He Puapua co-author Professor Claire Charters has been appointed Rongomau Taketake (Indigenous rights governance partner) at the Human Rights Commission (Te Kāhui Tika Tangata). Photo / Whakaata Māori
The chair of the committee that produced the contentious He Puapua report has been appointed to lead work on Indigenous issues, at the Human Rights Commission (Te Kāhui Tika Tangata).
Legal scholar and Auckland University law professor Claire Charters (Ngāti Whakaue, Ngāti Tūwharetoa, Ngā Puhi, Tainui) will provide ‘tangata whenua leadership’, with a ‘view to enhancing the commission’s governance’ the commission said in a statement.

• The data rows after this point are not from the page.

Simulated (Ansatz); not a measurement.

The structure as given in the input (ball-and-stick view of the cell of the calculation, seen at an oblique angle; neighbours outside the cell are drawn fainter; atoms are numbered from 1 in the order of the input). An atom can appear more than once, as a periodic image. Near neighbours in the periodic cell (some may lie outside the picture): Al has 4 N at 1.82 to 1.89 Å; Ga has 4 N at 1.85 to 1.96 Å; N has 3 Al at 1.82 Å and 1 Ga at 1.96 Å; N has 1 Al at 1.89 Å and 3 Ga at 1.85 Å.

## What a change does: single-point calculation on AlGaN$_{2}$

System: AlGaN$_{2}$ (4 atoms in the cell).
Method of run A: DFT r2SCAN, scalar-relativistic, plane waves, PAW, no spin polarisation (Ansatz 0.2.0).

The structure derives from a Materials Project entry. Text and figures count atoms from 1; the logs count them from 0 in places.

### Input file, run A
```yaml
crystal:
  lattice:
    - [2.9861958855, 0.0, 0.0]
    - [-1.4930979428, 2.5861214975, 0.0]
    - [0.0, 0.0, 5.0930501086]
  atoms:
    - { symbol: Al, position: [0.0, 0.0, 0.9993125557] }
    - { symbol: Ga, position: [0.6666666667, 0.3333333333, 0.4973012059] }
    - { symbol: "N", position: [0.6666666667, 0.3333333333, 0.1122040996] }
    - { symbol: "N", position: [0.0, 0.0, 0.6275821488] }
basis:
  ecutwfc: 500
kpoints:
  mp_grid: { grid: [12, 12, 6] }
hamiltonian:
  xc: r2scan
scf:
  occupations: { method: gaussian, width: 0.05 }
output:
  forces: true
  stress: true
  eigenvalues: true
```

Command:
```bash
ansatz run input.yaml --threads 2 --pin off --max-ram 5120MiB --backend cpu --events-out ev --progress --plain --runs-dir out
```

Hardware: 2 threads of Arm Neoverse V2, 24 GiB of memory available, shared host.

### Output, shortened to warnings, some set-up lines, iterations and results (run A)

“She will also advise and support existing projects and mahi to advance understanding of Te Tiriti o Waitangi and the United Nations Declaration on the Rights of Indigenous Peoples,” it said.
The Human Rights Commission provides advice and recommendations to the government and other public bodies on human rights issues, including legislation, policies, and practices that affect human rights.
The body is also responsible for investigating and resolving complaints of discrimination based on race, gender, age, religion, disability, sexual orientation, and other grounds.
“[Charters] brings internationally recognised expertise on indigenous peoples’ rights, which will greatly benefit the commission’s work,” Te Amokapua Chief Human Rights Commissioner Paul Hunt said.
A co-author of He Puapua (A break), a report commissioned in 2019 by the government to inquire into measures to achieve the goals set out by the United Nations Declaration on the Rights of Indigenous Peoples (UNDRIP), Charters has also championed constitutional transformation to realise Māori rights within Te Tiriti o Waitangi and He Whakaputanga, in addition to the UNDRIP.
“I’m looking forward to putting into practice a lot of my hopes and ambitions for constitutional transformation and the realisation of indigenous peoples’ rights.” Charters said in a statement.
“Progressing those rights is about honouring our tūpuna and ensuring future generations can achieve the vision set down in Te Tiriti o Waitangi to enjoy equality alongside all New Zealanders,”
He Puapua proved controversial because political opponents such as National and ACT associated it with separatism, even though the United Nations declaration was signed by a National government in 2010, with previous governments declining to do so.
University of Auckland Law Academic, Professor Claire Charters discusses if Aotearoa could become a republic, and whether tauiwi should have a right to vote in a referendum on the issue. Video / Will Trafford / Whakaata Māori
The report discuses recommendations for advancing the rights and aspirations of Māori, including tino rangatiratanga around parliamentary process and local government, the justice system, and sovereignty of whenua.
Under new prime minister Chris Hipkins, the government has signalled it is pumping the brakes on the report’s recommendations, particularly as it relates to the implementation of the government’s Three Waters reforms.
The Commission partnered with the National Iwi Chairs Forum to bolster its Indigenous leadership, in the appointment of Professor Charters; a pōwhiri welcomed Charters into the role of Rongomau Taketake (Indigenous rights governance partner).
“The pōwhiri was beautiful. I felt very welcomed and it was lovely that the Law School kaiārahi and my Ngāti Whakaue kaumātua were there to hand me over to the Commission. It meant a lot.” Charters said.
The Forum partnership and the appointment of Charters, according to Meng Foon, Kaihautū Whakawhanaungatanga-ā-Iwi (Race Relations Commissioner) is another step towards the Commission respecting and implementing te Tiriti o Waitangi.
“Claire has extensive experience working on the United Nations Declaration on the Rights of Indigenous Peoples, and that will be a huge asset as we support the implementation of the declaration here in Aotearoa New Zealand,” says Foon.
National Iwi Chairs Forum Pou Tikanga Professor Margaret Mutu hopes that the Commission's joint initiative with the Forum will be one from which the entire public sector can learn.
“We relish this opportunity to work with Te Kāhui Tika Tangata to ensure that it is responsive and accountable to Tangata Whenua aspirations and needs,” Professor Mutu said.